The Los Angeles Lakers’ decision not to pull a trigger for a trade in 2017 ultimately may have shaped NBA history.
That summer, Paul George requested a trade from the Indiana Pacers and was reportedly hell-bent on forcing his way to his hometown Lakers. No agreement between the two teams could be reached, however, as the Lakers opted to hold on to their assets (namely Brandon Ingram and Lonzo Ball) and attempt to sign the Palmdale native as a free agent the following year.
What followed is well-known. George was traded to the Oklahoma City Thunder and re-signed with them without giving the Lakers a meeting. After playing through one year of his new contract, he requested a trade to the LA Clippers to team up with Kawhi Leonard and rival the Lakers’ own dynamic duo of LeBron James and Anthony Davis.
George, however, seems to be rewriting the script as he told ESPN’s Ohm Youngmisuk that his first choice in 2017 was actually a trade to the San Antonio Spurs who still employed Leonard at the time.
When the All-Star forward informed the Indiana Pacers that he wanted to be traded, reports came out that he wanted to return home and be moved to the Los Angeles Lakers. But George had another team on top of his wish list.
“I wanted to be traded to San Antonio,” George says. “We wanted to go to San Antonio first, and we didn’t make that happen.”
The Spurs, of course, did not have the high level assets required to make that trade happen. Youngmisuk confirms that there were discussions between San Antonio and Indiana but nothing materialized.
It’s still very difficult to believe that the Spurs were George’s first option, however, due to a variety of verifiable facts.
Leonard played a total of nine games in the 2017-18 season before forcing his way out of San Antonio. And while the extent of his injury was under wraps or unknown, it was already a concern; Leonard missed the first 27 games of that season before attempting his short comeback. For as much as Leonard and George planned their move to the Clippers, one would assume that issue was discussed during the 2017 offseason.

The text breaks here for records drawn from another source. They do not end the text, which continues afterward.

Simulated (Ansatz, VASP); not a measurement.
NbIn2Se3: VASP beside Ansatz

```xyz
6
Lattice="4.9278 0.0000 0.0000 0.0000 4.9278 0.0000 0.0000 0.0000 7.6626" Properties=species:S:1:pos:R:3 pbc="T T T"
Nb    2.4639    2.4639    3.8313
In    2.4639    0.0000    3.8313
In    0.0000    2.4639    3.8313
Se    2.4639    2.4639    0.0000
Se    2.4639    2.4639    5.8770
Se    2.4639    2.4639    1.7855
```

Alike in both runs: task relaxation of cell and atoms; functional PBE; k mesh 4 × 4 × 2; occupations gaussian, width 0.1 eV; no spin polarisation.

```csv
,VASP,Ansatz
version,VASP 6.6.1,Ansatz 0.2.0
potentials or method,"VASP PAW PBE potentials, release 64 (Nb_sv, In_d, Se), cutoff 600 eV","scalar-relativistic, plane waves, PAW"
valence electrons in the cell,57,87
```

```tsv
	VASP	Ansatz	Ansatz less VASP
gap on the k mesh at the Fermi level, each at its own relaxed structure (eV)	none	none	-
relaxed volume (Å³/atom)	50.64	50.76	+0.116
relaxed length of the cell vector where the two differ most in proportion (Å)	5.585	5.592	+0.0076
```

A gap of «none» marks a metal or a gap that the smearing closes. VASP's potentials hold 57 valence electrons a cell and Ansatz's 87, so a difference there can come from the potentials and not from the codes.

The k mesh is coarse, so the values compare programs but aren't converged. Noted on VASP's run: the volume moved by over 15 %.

Even ignoring the three-part miniseries George produced to document his 2018 free agency in which he talked about his dreams of donning the purple and gold, it was clear that there was strong mutual interest in getting George to the Lakers. Team president Magic Johnson even attracted a hefty tampering charge in that process.
George goes on to say that the Lakers unwillingness to trade for him was “in the back of my mind” as he made his free agency decision. Not only does that imply a complete lack of awareness at how the NBA trade market works, it seemingly contradicts his quote in the same story that he felt “obligated” to re-sign with the Thunder for a year but had planned on teaming up with Leonard ever since he arrived in OKC.
George’s comments are quintessentially Paul George. They contradict each other while giving lip service to the people he needs to please in this moment (Kawhi and Clippers fans). George either always wanted to team up with Leonard and only re-signed in OKC to make his money and wait for Kawhi to be a free agent or he wanted to be a Laker from the start and was upset at them not doing more to get him even though it would have depleted the roster alongside him. He can’t have it both ways.
At the end of the day, Lakers fans are probably much too tired to keep talking about what could have been with Paul George. Ultimately, it may have worked out in the best way possible for all parties; the Lakers lead the league with a 12-2 record behind James and Davis while George’s invasive hairline has created another superstar duo across the hall.